Forty Million Refugees
There are no less than forty million refugees in the world today. Forty million people living in misery and hopelessness. Such is the appalling truth revealed in a little book recently published—Refugees 1960 (Penguin Books, 2s. 6d.).
It is written by Kaye Webb with sketches by Ronald Searle, and covers forty-eight pages. In no sense, therefore, can it be described as an exhaustive work, but in the available space, the authors at least leave us in no doubt about the plight of these our fellow humans, condemned to rot away their pathetic lives in squalor and degradation. Disused army barracks, decaying hotels and (grimly ironical) even former concentration camps—in fact, any old building the authorities can lay hands on—have been pressed into use to accommodate these poor souls. Ill-fed, ill-clothed and ill-housed, it is small wonder that the health of many of them suffers, and with it their chance of escape.

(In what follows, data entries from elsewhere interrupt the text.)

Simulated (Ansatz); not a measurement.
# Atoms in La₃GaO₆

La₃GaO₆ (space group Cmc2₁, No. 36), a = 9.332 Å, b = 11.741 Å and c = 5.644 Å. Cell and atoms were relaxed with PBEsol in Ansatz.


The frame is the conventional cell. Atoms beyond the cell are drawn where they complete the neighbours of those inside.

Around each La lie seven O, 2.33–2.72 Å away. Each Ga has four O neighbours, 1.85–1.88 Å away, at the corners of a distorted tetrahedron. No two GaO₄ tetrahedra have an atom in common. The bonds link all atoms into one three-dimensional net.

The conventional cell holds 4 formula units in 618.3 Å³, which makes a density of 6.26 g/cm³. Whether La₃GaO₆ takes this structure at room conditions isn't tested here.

For it is the lucky few only who manage to break through the mass of regulations and restrictions which the various powers insist on observing before they will allow a refugee to settle within their boundaries. For instance, they must not be too old or too young. They must not be ill. They must not be “immoral,” nor illegitimate children. These are just some of the obstacles to overcome before the unfortunate person can gain entry into one of the major capitalist states.
Generally, the fairly young and healthy are the ones who manage to get away, because as the book tells us, they represent an economic gain to the state which accepts them. In other words, they can be employed profitably and the majority of those who remain, cannot. Socialists find this hardly surprising. Human considerations take a back seat in an inhuman world, where our whole lives are dominated by the profit motive.
The smallest camp in Greece has fifty-seven families of Assyrians who came from Mesopotamia forty years ago, and whose youngsters recently refused to emigrate rather than leave their sick and aged relatives behind.. This is a reminder that, like many of capitalism’s evils, the refugee problem is not new. It is still with us, only more so than before, having been greatly accentuated by the last great war and the carve-up which followed. Many more were then “displaced” and will probably never be able to return to their former homes. And as we have seen, the chances of making a new home for themselves elsewhere are pretty slim.
Yet, despite this, the authors fondly hope that in this world refugee year, the camps can be emptied and the conscience of the capitalist world stirred so deeply that every man, woman and child will be resettled. Just listen to this:
“Every country with room to spare should ease open its bureaucratic door and undertake to accept without ‘ifs’ or ‘buts’ a percentage of the sick or economically useless human beings, to balance what they have gained from the young, healthy immigrants who will be benefiting their economy without any cost to them in education or training.”
A tall order indeed. It is hopeless to appeal to the conscience of a society which has been directly responsible for such a monstrosity. Far better to have a world where man can be free to travel over its surface without the futile restrictions of nationality, and where he can satisfy his needs from a sufficiency of wealth that only Socialism can make available.
But when all this has been said, it is still worthwhile to read Refugees 1960. Mainly, it is a plain, straightforward statement of very unpalatable facts, and no attempt has been made to grind a political axe. Yet by its very simplicity of style and presentation, this book shouts a condemnation of capitalist society from every page.
E. T. C.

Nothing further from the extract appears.